You’ve heard the term, “buyer beware”, but here’s a new one for you, “seller beware”. FHA, one of the most used loan programs in America for individuals who have low amounts for a down payment or not so good credit, have released their new appraisal Manual. What does this mean to sellers? A seemingly innocuous change that has significant ramifications.
Take for example the case of the “missing GFCI receptacle”, not called out by a home inspector, but by an FHA appraiser. Under the new FHA Single Family Housing Policy Handbook 4000.1 (so there were really 4000 of these things?), what may have been code when a home was built, if FHA is going to issue the purchase loan, then it has to be brought up to current building code.

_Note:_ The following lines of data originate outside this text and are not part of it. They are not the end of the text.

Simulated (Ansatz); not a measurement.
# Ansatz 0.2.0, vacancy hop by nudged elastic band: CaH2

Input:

This is an issue on so many levels, but let’s start with the obvious. If a buyer wants a home that meets current building codes, they ought to consider buying a new home. To put the regulatory burden of upgrading a home to current building codes will be, in many cases cost prohibitive to sellers who accept a purchase contract where an FHA purchase loan will be used by the buyer. Then why on earth would a seller accept a purchase offer from an FHA buyer?
At another level, is it really a federal agency authority to regulate loans for some buyers, overriding historical authority for building code enforcement by local municipal governments? Talk about big brother.
Then there is the outright discrimination that is brought on by such a policy. Today it is th GFCI (ground fault circuit interrupting) that is less than 6 feet away from a sink, tomorrow what will it be? As we all know, federal government agencies are never happy with the power they have, they must always push for more. If sellers are going to be forced to upgrade their homes to meet current building codes for buyers, at no cost to the buyers, then where does that leave the equity position for sellers?
Sellers should think twice about accepting purchase offers that specify an FHA purchase loan, save they might be on the hook for significant hidden costs related to the sale of their home.